Our clients operate in a global marketplace. An increasingly common feature of our work is the prevalence of cross-border contentious and advisory work in relation to corporate and commercial disputes and international trusts and funds. In this context, we are able to offer our clients the benefit of substantial experience and long-established connections in many overseas jurisdictions, particularly in the Caribbean and the Atlantic. Recently members of Chambers have also been active in the emerging markets in Russia, Eastern Europe, Central Asia, South East Asia and Africa. Such work has included not only advice and litigation but also drafting legislation.

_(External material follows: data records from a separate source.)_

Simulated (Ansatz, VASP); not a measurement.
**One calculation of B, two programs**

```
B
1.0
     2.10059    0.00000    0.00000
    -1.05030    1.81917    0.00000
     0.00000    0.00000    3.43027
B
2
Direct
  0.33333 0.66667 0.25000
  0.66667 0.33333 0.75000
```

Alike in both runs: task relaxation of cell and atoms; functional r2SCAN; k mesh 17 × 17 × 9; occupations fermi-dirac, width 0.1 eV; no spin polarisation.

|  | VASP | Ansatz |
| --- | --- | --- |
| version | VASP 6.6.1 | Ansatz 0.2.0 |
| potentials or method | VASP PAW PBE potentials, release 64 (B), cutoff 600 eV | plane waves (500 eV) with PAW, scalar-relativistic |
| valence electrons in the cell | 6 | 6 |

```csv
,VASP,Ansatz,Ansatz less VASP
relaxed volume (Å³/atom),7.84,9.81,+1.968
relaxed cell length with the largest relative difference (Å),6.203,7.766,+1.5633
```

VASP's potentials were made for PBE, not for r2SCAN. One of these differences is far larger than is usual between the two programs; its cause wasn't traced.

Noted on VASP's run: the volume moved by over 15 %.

Insolvency work also has an increasingly international element. Cases can raise a multitude of problems, such as determining a party’s centre of main interests or the collective distribution of assets in different jurisdictions. We are accustomed to acting in cases which raise issues of foreign law or invoke foreign insolvency regimes (such as the US Bankruptcy Code) as well as working alongside foreign lawyers and officeholders. Our members also have experience of multi-jurisdictional issues arising under the EC Regulation on Insolvency Proceedings, the Cross-Border Insolvency Regulations 2006, section 426 of the Insolvency Act 1986 and the common law.

With all these international aspects to our work, many members of Chambers have been called to the local Bar of numerous overseas jurisdictions, both ad hoc and on a permanent basis.